-1

I've created a script in python to get different lins from a webpage currently stored in my links variable as json. I can't process further to extract all the links available there.

This is my try:

import json
import requests
from bs4 import BeautifulSoup

url = 'https://www.afterpay.com/en-AU/categories'

r = requests.get(url)
soup = BeautifulSoup(r.text,"lxml")
item = soup.select_one("[data-react-class='SharedStateHydrator']")
categories = json.loads(item.get("data-react-props"))['categoriesResponse']['data']
for linklist in categories:
    links = linklist['relationships']
    print(links)

Output of an individual block out of several:

{'stores': {'links': {'related': 'https://store-directory-api.afterpay.com/api/v1/categories/jewellery/stores?locale=en-AU'}}, 'topStores': {'links': {'related': 'https://store-directory-api.afterpay.com/api/v1/categories/jewellery/stores?locale=en-AU'}}, 'featuredStores': {'links': {'related': 'https://store-directory-api.afterpay.com/api/v1/categories/jewellery/stores?featured=true&locale=en-AU'}}, 'children': {'data': [{'type': 'categories', 'id': '135'}, {'type': 'categories', 'id': '326'}, {'type': 'categories', 'id': '38'}]}}

All the links connected to related keys.

How can I fetch all the links?

MITHU
  • 113
  • 3
  • 12
  • 41
  • Possible duplicate of [Iterate over nested dictionary](https://stackoverflow.com/questions/8335096/iterate-over-nested-dictionary) – Markus Jun 14 '19 at 11:23
  • Take a look at how to loop through nested dicts like here: https://stackoverflow.com/questions/8335096/iterate-over-nested-dictionary or: https://stackoverflow.com/questions/10756427/loop-through-all-nested-dictionary-values – Markus Jun 14 '19 at 11:24

3 Answers3

1

Try this:

import json
import requests
from bs4 import BeautifulSoup

url = 'https://www.afterpay.com/en-AU/categories'
r = requests.get(url)
soup = BeautifulSoup(r.text,"lxml")
item = soup.select_one("[data-react-class='SharedStateHydrator']")
categories = json.loads(item.get("data-react-props"))['categoriesResponse']['data']

json_data = []

for linklist in categories:
    links = linklist['relationships']
    #iterate all related url
    for sub_dict in links:
        if "children" == sub_dict:
            continue

        # fetch all related url
        related_url = links[sub_dict]['links']['related']

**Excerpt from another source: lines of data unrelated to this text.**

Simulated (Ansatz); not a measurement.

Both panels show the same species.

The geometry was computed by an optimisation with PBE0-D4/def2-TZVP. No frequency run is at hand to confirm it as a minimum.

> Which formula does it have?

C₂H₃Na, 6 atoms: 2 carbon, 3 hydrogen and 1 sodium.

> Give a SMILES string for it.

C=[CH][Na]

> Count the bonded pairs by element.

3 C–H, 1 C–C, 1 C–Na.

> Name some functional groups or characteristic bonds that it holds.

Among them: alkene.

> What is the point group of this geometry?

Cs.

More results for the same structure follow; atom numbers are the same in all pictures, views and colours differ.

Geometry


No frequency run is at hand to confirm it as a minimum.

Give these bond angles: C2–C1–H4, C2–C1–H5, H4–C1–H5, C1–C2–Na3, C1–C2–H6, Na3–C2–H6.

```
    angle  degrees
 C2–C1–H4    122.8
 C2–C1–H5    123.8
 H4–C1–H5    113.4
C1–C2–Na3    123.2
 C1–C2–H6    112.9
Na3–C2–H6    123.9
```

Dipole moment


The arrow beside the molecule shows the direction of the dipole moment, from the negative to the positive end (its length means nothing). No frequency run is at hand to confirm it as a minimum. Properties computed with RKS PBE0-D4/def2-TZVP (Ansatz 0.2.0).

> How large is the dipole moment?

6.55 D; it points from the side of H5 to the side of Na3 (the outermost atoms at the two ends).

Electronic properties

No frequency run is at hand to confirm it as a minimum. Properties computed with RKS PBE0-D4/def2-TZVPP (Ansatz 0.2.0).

        # fetch all related ulr json response
        links[sub_dict]['links']['response_data'] = requests.get(related_url).json()

    json_data.append(links)

print(json_data)
bharatk
  • 4,202
  • 5
  • 16
  • 30
  • You got me wrong ,dear. Just check out the json i've pasted above. You got the links which are only within `stores`. The are other categories, as in `topStores` `featuredStores` etc. However, all the categories have this `related` keys in common. I want to get all the links out of all the categories. Thanks. – MITHU Jun 14 '19 at 11:16
  • @MITHU Answer Updated. – bharatk Jun 14 '19 at 11:27
1

just iterate over dictionary

import json
import requests
from bs4 import BeautifulSoup
url = 'https://www.afterpay.com/en-AU/categories'
r = requests.get(url)
soup = BeautifulSoup(r.text,"lxml")
item = soup.select_one("[data-react-class='SharedStateHydrator']")
categories = json.loads(item.get("data-react-props"))['categoriesResponse']['data']
for linklist in categories:
    links = linklist['relationships']
    for key,related in links.items():
        if 'links' in related.keys():
            for key2,link in related.get('links').items():
                print(link)
Pavan Kumar T S
  • 1,539
  • 2
  • 17
  • 26
1

The following is quick (though worth confirming it is the required list)

import re, requests

r = requests.get('https://www.afterpay.com/en-AU/categories')
p = re.compile(r"related":"(.*?)&")
links = p.findall(r.text)
QHarr
  • 83,427
  • 12
  • 54
  • 101